Oct. 12, 2015 by Darius
I recently read From Deep State to Islamic State: The Arab Counter-Revolution and Its Jihadi Legacy by French Middle East scholar Jean-Pierre Filiu. The book is an up-to-date analysis of why the Arab Spring crashed and burned, woven into the larger narrative of Middle Eastern despotism over the course of the last six decades.
Filiu combines two metaphors to frame Middle Eastern despotism. The first metaphor, with which Filiu starts the book, is that of the Deep State. The Deep State was coined as a phrase in Turkey during the government’s first war with Kurdish separatists. A car crash exposed major links between Turkish security forces, organized criminals, and ethnic militias, leading to the claim that the intelligence apparatus in Turkey had gone “deep,” permeating the shadowy, unelected regions of the state to manipulate the elected government to its own ends. Filiu discusses the Deep State in the context of Middle Eastern governments, especially Egypt, where the ancien regime managed to seize back the reins of power after the 2011 popular revolution.
Filiu’s second metaphor, much more central to the book, is the idea of modern Arab governments as Mamluk states. The Mamluks were originally slave-soldiers serving the rulers of Egypt. Eventually, though, the Mamluks effectively overthrew the government, becoming Egypt’s de facto rulers for centuries. Throughout their rule, though, Mamluks claimed to be acting under the aegis of the caliph, who had been reduced to a powerless figurehead. Filiu likens modern Arab governments, like those found in Algeria, Egypt, Yemen, and Syria, composed of cliques of military or former military men, radically opposed to the idea of democracy, to the Mamluks. The publics of these countries are the powerless caliphs: “elections” are held by the Mamluks to grant themselves a new fig leaf with which to cover their brutal rule.
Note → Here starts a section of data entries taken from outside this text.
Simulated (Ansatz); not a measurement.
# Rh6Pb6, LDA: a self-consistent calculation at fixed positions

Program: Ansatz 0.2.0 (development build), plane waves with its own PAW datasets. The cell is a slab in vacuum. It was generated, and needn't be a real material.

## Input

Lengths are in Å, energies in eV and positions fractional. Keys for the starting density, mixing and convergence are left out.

From Deep State to Islamic State is effectively a decade-by-decade, country-by-country analysis of how the Arab people have been deceived, repressed, and ultimately crushed by their governments. Filiu details how a generation of military officers, including Gamal Abdel Nasser in Egypt, Ali Abdullah Saleh in Yemen, and a whole host of Algerians, seized power, then portrayed themselves as rescuing the nation from foreign or monarchical oppressors. Over time, these governments, composed of small groups of military officers, grew to control the political arena, economy, and all other facets of life in their countries. Rigged elections ostensibly showed popular approval rates for the government reaching as high as 99%.
One of the characteristics of a Mamluk state, according to Filiu, is an absolute refusal to compromise in any way on the economic and political power of its members. Democratic twitches were strangled in their cradles, and when a democratic movement did break out, as in the case of Algeria in 1991, the Mamluks did not hesitate to use massive violence to crush it. In Algeria, the Mamluks preferred to ignite a decade-long civil war, killing hundreds of thousands, than budge an inch. In Syria, Bashar al-Assad has made the same choice.
Filiu expounds on the Egyptian revolution, where the Mamluks managed to hijack the popular revolution in order to maintain their positions in society and, eventually, roll back the revolution entirely. Here, too, the Egyptian Mamluks did not shrink from violence, slaughtering hundreds of nonviolent Islamist protesters in the streets when they dared challenge the counterrevolution.
From Deep State to Islamic State starts rather ponderously, and Filiu’s best work comes in two chapters towards the end of the book. In the first, “The Rise of the Security Mafias,” Filiu details how Arab Mamluks from Algeria to Syria manufactured military crises to funnel ever greater shares of the budget into their own pockets (Algeria escalated a border crisis with Morocco to create a lucrative smuggling operation, and Hafez Assad engineered a Syrian occupation of Lebanon, which turned into a years-long looting spree). In addition to domestic pillaging, the Mamluks became experts at sucking up to the teat of foreign donors, managing to siphon off billions without giving up the slightest bit of leverage on policy. Remarkably, Egypt and Syria managed to make billions off the 1973 war with Israel. By signing a peace treaty with Israel, Egypt received more than $1.3 billion from the United States for decades. Syria, for its part, remained at “war” with Israel, despite not firing a shot since 1974, but nonetheless reaped enormous sums from Gulf Arab states for its “confrontation” policy.
The second chapter, “The ‘Global Terror’ Next Door,” details how Mamluk states, most notably Egypt and Yemen, managed to hook themselves up to American largesse by positioning themselves as “partners” in the War on Terror while at the same time their intelligence agencies continued to collaborate with jihadi groups. Filiu also paints a damning picture of the ways in which Mamluk regimes have sacrificed their people yet again by intentionally unleashing jihadist insurgencies, ideally at a low enough level so as not to seriously threaten the Mamluks but a high enough level to justify massive military spending and a crackdown on freedoms. These two chapters make for some jaw-dropping reading.
Based on From Deep State to Islamic State, the future of the Middle East is not bright. The lone success story of the Arab Spring, Tunisia, was never a Mamluk state: the Tunisian military was small and non-political. No Mamluk regime has ever peacefully given up power. It is unlikely that any will.